April 9, 2022

The Atomic City Girls

Author: Janet Beard
Genre: Historical Fiction
Publisher: HarperCollins Publishers, 2018
Pages: 384
Rating: Recommend

Synopsis: In November 1944, eighteen-year-old June Walker boards an unmarked bus, destined for a city that doesn't officially exist. Oak Ridge, Tennessee has sprung up in a matter of months - a town of trailers and segregated houses, 24-hour cafeterias, and constant security checks. There, June joins hundreds of other young girls operating massive machines who purpose is never explained. They know they are helping to win the war, but must ask no questions and reveal nothing to outsiders.

The girls spend their evenings socializing and flirting with soldiers, scientist, and workmen at dances and movies, bowling alleys and canteens. June longs to know more about their top-secret assignment and begins and affair with Sam Cantor, the young Jewish physicist from New York who oversees the lab where she works and understands the end goal only too well, while her beautiful roommate Cici is on her own mission: to find a wealthy husband and escape her sharecropper roots. Across town, African-American construction worker Joe Brewer knows nothing of the government's plans, only that his new job pays enough to make it worth leaving his family behind, at least for now. But a breach in security will intertwine his fate with June's search for answers.

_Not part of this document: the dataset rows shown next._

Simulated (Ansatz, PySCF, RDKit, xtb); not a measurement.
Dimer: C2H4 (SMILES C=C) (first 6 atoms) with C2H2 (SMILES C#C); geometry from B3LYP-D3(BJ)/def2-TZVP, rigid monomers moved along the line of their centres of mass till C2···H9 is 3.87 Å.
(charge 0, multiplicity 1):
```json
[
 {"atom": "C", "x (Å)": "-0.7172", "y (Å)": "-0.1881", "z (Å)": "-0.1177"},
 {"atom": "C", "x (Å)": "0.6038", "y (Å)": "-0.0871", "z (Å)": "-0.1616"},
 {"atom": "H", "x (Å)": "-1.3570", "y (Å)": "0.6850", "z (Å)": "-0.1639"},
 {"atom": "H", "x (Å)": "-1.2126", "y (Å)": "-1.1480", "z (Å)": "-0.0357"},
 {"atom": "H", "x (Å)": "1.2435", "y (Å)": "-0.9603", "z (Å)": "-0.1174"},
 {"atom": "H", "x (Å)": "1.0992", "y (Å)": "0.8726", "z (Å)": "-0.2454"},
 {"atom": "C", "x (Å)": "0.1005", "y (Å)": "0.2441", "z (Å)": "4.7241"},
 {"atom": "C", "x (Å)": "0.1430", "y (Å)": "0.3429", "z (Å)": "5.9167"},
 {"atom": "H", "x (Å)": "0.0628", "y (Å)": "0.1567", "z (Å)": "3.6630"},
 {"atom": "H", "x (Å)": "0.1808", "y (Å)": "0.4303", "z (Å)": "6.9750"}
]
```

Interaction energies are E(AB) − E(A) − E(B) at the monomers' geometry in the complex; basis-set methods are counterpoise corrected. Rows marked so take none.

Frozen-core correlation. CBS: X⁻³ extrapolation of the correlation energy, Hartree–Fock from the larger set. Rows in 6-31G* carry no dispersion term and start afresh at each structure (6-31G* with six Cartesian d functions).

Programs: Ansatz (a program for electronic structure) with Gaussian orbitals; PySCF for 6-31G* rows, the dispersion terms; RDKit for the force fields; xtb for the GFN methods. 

When the bombing of Hiroshima brings the truth about Oak Ridge into devastating focus, June must confront her ideals about loyalty, patriotism, and war itself.

Review: This book has been on my radar for quite some time, and when "a novel about a historical event" popped up in a reading challenge I'm doing for a Facebook group, it seemed like a good option.

If I have one complaint it's that there are so many characters to follow. However, I believe the author wanted to show life in Oak Ridge from various points-of-view: the women who were taking the place of the men in the workforce since so many were fighting oversees, the scientists, the black laborers, all are represented in this novel. Eventually, it is revealed how all the characters are linked. Unfortunately, character development was lacking.

Where this novel succeeded though was that it brought Oak Ridge to life in a way that a museum exhibit cannot.

Along with actual pictures provided by the Department of Energy, this is an excellent book about a secretive time in American history.

I highly recommend a novel I read a few years ago, The Wives of Los Alamos: same time period, related topic, and really well done.